Data Leapfrog is our most radical project at the End-to-End Value Chain Pillar. Its premise is that the industry’s reliance on legacy systems and processes inhibits progress on product data accuracy and completeness.  The project consists on five different pilots that could tangibly demonstrate a potential solution – or part of a solution – to data accuracy & completeness, that:

  • Leverage new technology/are not encumbered by legacy systems
  • Will deliver much faster than current approaches
  • Are not exclusive to any companies

The five pilots are the following, each to be led by a handful of retailers and manufacturers:

Pilot Summaries

Download the summary of pilots, workshops and Steering Committee discussions as prepared for the Leapfrog Pilots Steering Committee.

  • Centralised Data Sharing – central registry of products

The objective of this pilot is to improve the accuracy and availability of product data, at least for a limited set of attributes. We want to achieve this with the brand owner benefiting from less labour to maintain the data and retailers and consumers benefiting from easier access to a more complete and trusted source. We will set up a measurement study in parallel to measure the benefits of the pilot and associated costs for all segments in the industry. This pilot is supported by Google, GS1 Cloud/US Data Hub, IWS, SAP and SmartLabel.


  • Standard Data Attributes – a common language and structure

Today, suppliers and retailers do not have a common architecture or hierarchy of data attributes. This makes data exchange costly because trading partners need to translate from one system to another. In this pilot, Ahold Delhaize, Metro AG, Migros Turkey, Walmart, P&G and Nestlé will define a minimum set of attributes to identify, buy, move and sell a product.  Our objective is to prove that 80% of product attributes are common and providing them in a standardise way reduces time and complexity. We will leverage all the previous work on data attributes by the CGF as well as GS1 and GMA/FMI/SmartLabel.

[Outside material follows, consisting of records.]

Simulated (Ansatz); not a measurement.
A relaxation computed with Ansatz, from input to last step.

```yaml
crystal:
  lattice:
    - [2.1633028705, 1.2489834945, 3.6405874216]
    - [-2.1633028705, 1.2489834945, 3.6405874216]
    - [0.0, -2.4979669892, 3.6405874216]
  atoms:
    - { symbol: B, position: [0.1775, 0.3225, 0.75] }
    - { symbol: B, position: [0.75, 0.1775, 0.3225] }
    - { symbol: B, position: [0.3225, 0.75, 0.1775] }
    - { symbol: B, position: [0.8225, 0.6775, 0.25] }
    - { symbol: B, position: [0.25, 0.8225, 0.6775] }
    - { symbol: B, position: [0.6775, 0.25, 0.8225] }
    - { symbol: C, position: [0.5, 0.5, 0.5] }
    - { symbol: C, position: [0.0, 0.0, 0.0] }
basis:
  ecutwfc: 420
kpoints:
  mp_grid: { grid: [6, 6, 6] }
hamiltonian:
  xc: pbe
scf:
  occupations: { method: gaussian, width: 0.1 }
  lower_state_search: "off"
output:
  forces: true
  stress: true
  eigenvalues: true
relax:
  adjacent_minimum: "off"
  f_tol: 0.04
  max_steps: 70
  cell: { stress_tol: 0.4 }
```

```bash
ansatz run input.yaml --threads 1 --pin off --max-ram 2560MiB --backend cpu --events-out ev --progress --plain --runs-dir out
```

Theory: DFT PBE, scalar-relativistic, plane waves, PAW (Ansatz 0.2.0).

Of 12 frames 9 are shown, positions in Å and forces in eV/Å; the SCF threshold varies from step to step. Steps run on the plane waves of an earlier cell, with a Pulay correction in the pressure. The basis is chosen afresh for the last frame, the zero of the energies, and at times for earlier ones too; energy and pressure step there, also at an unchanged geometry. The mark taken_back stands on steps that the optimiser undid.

  • Data Quality Scorecard – automated continuous improvement

Today, there is no reliably fact- based assessment of data quality, using common definitions and end to end visibility. In this pilot, Ahold Delhaize, Metro AG, Colgate-Palmolive, Johnson & Johnson, Mondelēz, Nestlé and JM Smucker will leverage existing tools and practices to develop and demonstrate a data quality scorecard. The scorecard will include common definitions of data quality and will incorporate assessments by both a company’s trading partners and its consumers (using a consumer panel). This pilot is supported by Google, GS1, IBM and IWS.



  • Automated Data Creation – simplified data provision

As noted above, the number of potentially required product attributes is well into the 100’s and increasing. In this pilot, Colgate-Palmolive, Unilever and Walmart will test the use of AI/machine learning to extract product attributes from available text and images and then populate ready-to-use templates.

We will test innovative solutions that help to automate both the extraction of data and the population of databases. The objectives for the pilot are to: increase data accuracy; reduce costs; and increase speed to market. We will measure success based on the precision and recall of attribute extraction, as experienced by the testing companies.

The technology for this pilot is from Walmart, CrowdAnalytix and Google. Walmart is spearheading the attribute extraction from texts and Google is doing the same for images. These models are being built on a CrowdAnalytix platform with investments from all three parties.


  • Federated Data Sharing – Connect on demand

Today, data sharing through centralised databases is slow and costly, as well as unable to adapt to the rapid changes in our business environment. In this pilot, METRO AG, SPAR International, Henkel, L’Oréal and Nestlé will test whether product data can be shared “on demand” directly between trading partners, without the need for a centrally managed repository.

We will allow direct connections between trading partners’ own internal Product Information Management (PIM) systems, using application programming interfaces (APIs) to connect the systems and Artificial Intelligence-enabled ‘translation interfaces’ to map from one company’s product language to the other’s. Our objective is to deliver trusted and verified data available on demand in a form the user needs it. We will test responses to a variety of different product information demands from retailers and consumers. This pilot is supported by Global Resonance, Google, SAP and Salsify. It will work closely with the “Centralised Data Sharing” Pilot.